Archive for February, 2011

I Dare You to Move…

Posted in Uncategorized on February 1, 2011 by ejrussell

This is coming together a little later than I had anticipated but I’m excited to be writing again. I’m now officially 27. To be honest I never thought I’d make it this far, and in some small way I really haven’t. I’m independent and an adult, but I haven’t really accomplished all that much since becoming an adult. I have several lofty goals this year, chief among them is to get working again. In good times this wouldn’t be so hard, however these aren’t good times. Far from it. So this is going to be a hard obstacle to overcome, however I’m confident that things are going to turn out for the best. In addition to all that I’m going to dust off my book again, because honestly it’s going to be a good exercise to write better stories.

The next goal is dating. I really hate it. It’s like the job interview from hell, only this time the boss is going to be around for an eternity. No pressure. However this time around I’m far more mature to really handle a relationship, and I’m also more confident a human being than I was even two years ago. I was always weird around girls and too self conscious to even speak to one normally. I still have that problem from time to time but now it’s toward girls I have no real interest in. That last sentence may seem kind of cold, but it’s the honest truth. If I feel I have no connection with a young woman then really what’s the point? Now to be fair, I’m always polite and will always lend an ear to those who need it, but I’m not going to fall all over myself to get to know someone I have no real desire to get to know. Having said that I am genuinely interested in getting to know as many girls as I can so I can choose wisely, y’know for the sake of eternity and all that.

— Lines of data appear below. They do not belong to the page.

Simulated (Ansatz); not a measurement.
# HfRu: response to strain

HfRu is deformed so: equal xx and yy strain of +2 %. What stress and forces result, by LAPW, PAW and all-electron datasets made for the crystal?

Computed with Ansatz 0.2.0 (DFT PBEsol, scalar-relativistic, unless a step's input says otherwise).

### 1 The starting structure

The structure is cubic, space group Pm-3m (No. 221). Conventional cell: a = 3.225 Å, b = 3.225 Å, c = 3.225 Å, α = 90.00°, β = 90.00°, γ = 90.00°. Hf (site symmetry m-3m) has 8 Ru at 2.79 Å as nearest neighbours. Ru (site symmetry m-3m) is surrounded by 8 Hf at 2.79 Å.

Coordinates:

The last part is going to be my education. The way things are looking now this may be a goal for next year. My debts are much too large to ignore right now to even think about going to school full time. I’d like to go eventually, and I’m excited for the future. It’s going to be hard when I do get there,only because I’m super lousy at school. How you “A” students do it is beyond me. I also have the trouble of setting my heart on just one subject because I love so many different things that it’s hard to decide on just one thing to pick. Maybe I’ll do the impossible and become a dual major. No. Forget that, forget I said any thing.

So that’s just about it, and I hope that all of these things turn out the way they need to. I’m just glad that I have so many friends and family who have been so supportive over the years. I’m not all that easy to live with, and It’s amazing that so many have taken frequent rides on my Mood Swings. So far it’s been an amazing journey and I hope that we can all continue to go forth with a firm reliance in Divine Providence and many laughs. To all of you have managed to put up with me over the years, you all are too important to me for words!